I'm in discussions with a press about a second edition of a 100k word edition of an Old English poem. I'm pushing for an open, on-line release of the text with Print-on-Demand and ePub sales from the site. Since the introduction is frequently cited, and is available in part on Google Books already (ironically for a print-and-CD-ROM digital edition, Google just scanned the print copy), my argument is the following:
1) People who are really in the market for a 100k word book on a 9-line poem are going to want to buy a copy in a format they can annotate, read off line, and that is generally more pleasing on the eye than a standard web-page (you'd be surprised how many people have wanted a copy in the last 8 years!)
2) People who are prepared to put up with poorer-quality, long-form presentation because they can get it for free on-line are basically already being lost to the Google Books site
3) Putting the whole argument and text out on the web will help keep the book central to debates in the field, presumably increasing the number of people buying copies under argument 1 above.
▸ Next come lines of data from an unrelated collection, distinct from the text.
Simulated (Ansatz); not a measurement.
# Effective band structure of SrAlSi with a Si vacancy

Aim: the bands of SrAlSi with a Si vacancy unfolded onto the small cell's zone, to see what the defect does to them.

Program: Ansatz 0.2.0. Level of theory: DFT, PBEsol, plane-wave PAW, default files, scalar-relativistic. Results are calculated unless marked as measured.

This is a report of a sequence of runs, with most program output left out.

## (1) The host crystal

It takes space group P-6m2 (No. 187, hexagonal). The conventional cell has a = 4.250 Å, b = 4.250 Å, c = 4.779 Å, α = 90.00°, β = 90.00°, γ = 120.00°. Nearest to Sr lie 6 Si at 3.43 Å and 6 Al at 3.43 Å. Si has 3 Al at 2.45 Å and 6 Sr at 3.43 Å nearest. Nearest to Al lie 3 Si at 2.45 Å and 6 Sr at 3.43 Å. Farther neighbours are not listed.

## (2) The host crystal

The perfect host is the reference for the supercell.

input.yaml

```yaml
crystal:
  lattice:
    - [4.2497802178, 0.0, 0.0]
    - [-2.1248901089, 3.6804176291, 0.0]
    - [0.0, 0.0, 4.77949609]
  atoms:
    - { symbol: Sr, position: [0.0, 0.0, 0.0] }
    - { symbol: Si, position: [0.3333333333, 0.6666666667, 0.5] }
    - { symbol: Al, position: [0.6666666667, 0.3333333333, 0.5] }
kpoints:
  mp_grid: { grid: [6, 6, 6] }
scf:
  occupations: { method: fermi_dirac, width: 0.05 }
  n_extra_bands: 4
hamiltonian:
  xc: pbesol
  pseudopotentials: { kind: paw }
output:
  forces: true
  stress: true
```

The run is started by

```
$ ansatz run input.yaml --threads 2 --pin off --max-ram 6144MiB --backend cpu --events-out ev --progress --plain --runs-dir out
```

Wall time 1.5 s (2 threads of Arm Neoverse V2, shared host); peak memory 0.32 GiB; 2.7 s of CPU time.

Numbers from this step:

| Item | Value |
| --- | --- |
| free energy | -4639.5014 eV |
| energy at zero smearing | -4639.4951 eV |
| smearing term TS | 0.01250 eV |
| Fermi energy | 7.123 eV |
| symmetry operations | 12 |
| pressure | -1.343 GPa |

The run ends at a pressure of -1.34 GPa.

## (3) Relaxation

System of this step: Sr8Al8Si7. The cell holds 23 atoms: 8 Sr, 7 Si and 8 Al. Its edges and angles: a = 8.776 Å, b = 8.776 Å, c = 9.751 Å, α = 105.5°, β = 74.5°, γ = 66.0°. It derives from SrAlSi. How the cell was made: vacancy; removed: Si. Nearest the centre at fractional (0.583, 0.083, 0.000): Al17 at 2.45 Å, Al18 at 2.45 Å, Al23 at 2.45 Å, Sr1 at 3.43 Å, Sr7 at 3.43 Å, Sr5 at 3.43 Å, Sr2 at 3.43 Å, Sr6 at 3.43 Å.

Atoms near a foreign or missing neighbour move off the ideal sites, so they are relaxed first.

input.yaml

4) Reprinting a book+CD-ROM digital text today captures the worst of all worlds: we miss the exposure on-line publication provides via search engines and we lock the most flexible format (the digital) in a medium that is increasingly difficult to use and is certainly not multi-platform.
I can think of one somewhat parallel case that seems to show these arguments: Peter Baker's Introduction to Old English which, I am told, has sold very well through the years even though it has always been freely available on-line in a version that, if anything, is actually more feature-rich than the print copy. Does anybody know of any other examples?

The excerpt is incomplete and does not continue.